Just about any type of goods and services can be involved in a derived demand situation. At times, the demand for ancillary goods that work with a given product is increased as the desirability for that product increases. For example, if the product in question is a man’s suit, a number of other goods may also be desirable to the same customer. This would include new shoes, a belt, a dress shirt, and a tie, as well as other accessories.

The same general principle can be applied to the demand for transportation. In order to supply consumers with various goods they desire, it is often necessary to ship those goods into the area from distant locations. From this perspective, it could be said that the demand for Florida oranges in Minnesota would create derived demand for reliable freight services to transport those oranges from Florida to Minnesota.
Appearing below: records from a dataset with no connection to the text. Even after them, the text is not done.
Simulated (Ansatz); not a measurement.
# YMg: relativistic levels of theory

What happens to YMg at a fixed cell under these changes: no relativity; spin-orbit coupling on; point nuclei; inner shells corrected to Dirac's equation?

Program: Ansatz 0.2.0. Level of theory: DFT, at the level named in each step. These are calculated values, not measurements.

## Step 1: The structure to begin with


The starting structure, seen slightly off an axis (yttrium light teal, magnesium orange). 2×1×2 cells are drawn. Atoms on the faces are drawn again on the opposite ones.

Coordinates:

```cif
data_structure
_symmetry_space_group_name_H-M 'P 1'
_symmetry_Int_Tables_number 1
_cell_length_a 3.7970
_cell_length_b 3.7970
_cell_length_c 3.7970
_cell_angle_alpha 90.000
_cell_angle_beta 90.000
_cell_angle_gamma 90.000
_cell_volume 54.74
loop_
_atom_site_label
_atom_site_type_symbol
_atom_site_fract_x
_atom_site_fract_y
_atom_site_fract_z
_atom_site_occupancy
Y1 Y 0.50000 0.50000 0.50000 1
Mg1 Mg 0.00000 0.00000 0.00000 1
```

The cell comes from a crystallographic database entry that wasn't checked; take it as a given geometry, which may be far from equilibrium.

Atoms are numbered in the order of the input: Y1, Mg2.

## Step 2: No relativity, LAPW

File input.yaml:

Some businesses are structured to take advantage of the reality of derived demand, and create product lines where all the items produced have some relation to one another. For example, a company may produce hot dogs as a main product, but also produce buns, pickles, and mustard and ketchup as secondary products. Doing so not only allows the company to fill the consumer demand for hot dogs, but also satisfy the derivative demand for goods that are often consumed along with the hot dogs.

The demand for any good or service in turn generates derived demand for other products. Just about any type of combination is possible, including a demand for a given service that in turn generates a demand for a specific good. Teleconferencing services are a common demand in many organizations that in turn triggers a demand for goods like speakerphones. Caterers provide a service to consumers, but in turn have a demand for food and various types of equipment that are key to providing that service. For businesses that can identify demand for various products that is triggered by the desire for one particular product, the opportunity to increase business volume and earn a healthy return is enhanced significantly.